The Indonesian government and separatist rebels in Aceh Province have agreed to hold emergency peace talks in Geneva, Switzerland. The talks are aimed at saving the five-month-old peace plan from collapse.
Indonesia's Chief Security Minister Susilo Bambang Yudhoyono said the government has agreed to hold talks in Geneva, Switzerland.
Mr. Yudhoyono said the government wants to hold talks immediately and the suggested date of April 25 is already late. But he said the rebels have agreed to the date and the venue of Geneva.
An official with the Swiss-based Henri Dunant Center, or HDC, which brokered the peace accord, confirmed that Geneva has been chosen as the site of the emergency meeting. But the official said the date of the talks is still to be decided.
The HDC is a non-governmental organization and has deployed scores of international observers across Aceh to help monitor the ceasefire outlined in the December 9 peace accord, which was signed by the government and rebels from the Free Aceh Movement.
The accord is considered by many to be the best chance Aceh has had in years to end its 26-year-old conflict which has claimed thousands of lives.
Indonesian officials and rebel leaders have bickered for days about where to hold the emergency meeting to address disputes in the peace process.
The rebels wanted the meeting in Geneva, which is where the peace deal was signed and which is near the homes of some exiled rebel leaders. The Indonesian government wanted the talks to take place in a more neutral location.

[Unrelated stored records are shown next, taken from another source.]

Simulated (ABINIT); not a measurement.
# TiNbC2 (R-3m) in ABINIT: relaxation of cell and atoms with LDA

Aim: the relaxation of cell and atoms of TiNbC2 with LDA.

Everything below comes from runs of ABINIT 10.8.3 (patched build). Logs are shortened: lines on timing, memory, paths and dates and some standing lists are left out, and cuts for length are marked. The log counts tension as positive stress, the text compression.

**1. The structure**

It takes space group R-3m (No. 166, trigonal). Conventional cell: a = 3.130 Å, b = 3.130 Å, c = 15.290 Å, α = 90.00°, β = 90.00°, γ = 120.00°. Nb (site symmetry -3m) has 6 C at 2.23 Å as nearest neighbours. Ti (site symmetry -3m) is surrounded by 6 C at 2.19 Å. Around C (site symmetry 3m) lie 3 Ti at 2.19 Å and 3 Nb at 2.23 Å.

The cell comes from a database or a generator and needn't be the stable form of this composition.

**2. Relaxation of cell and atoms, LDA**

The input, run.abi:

The two sides appear to have a lot to iron out with both sides accusing each other of violations. The rebels had promised to store weapons while the government promised to move soldiers to defensive positions. These are interim measures as the government implements an autonomy plan for the region. But that deal too seems to be a point of contention. The rebels insist they have a right to push for full independence, even under this plan. The government disagrees and has threatened to resume military operations unless the peace accord gets back on track.
In addition, HDC monitors last month were forced to pullout from field office to Aceh's provincial capital because threats of violence against them.
Since the relocation of international monitors, ceasefire violations have soared. At least 30 people have died after a period of relative peace and stability.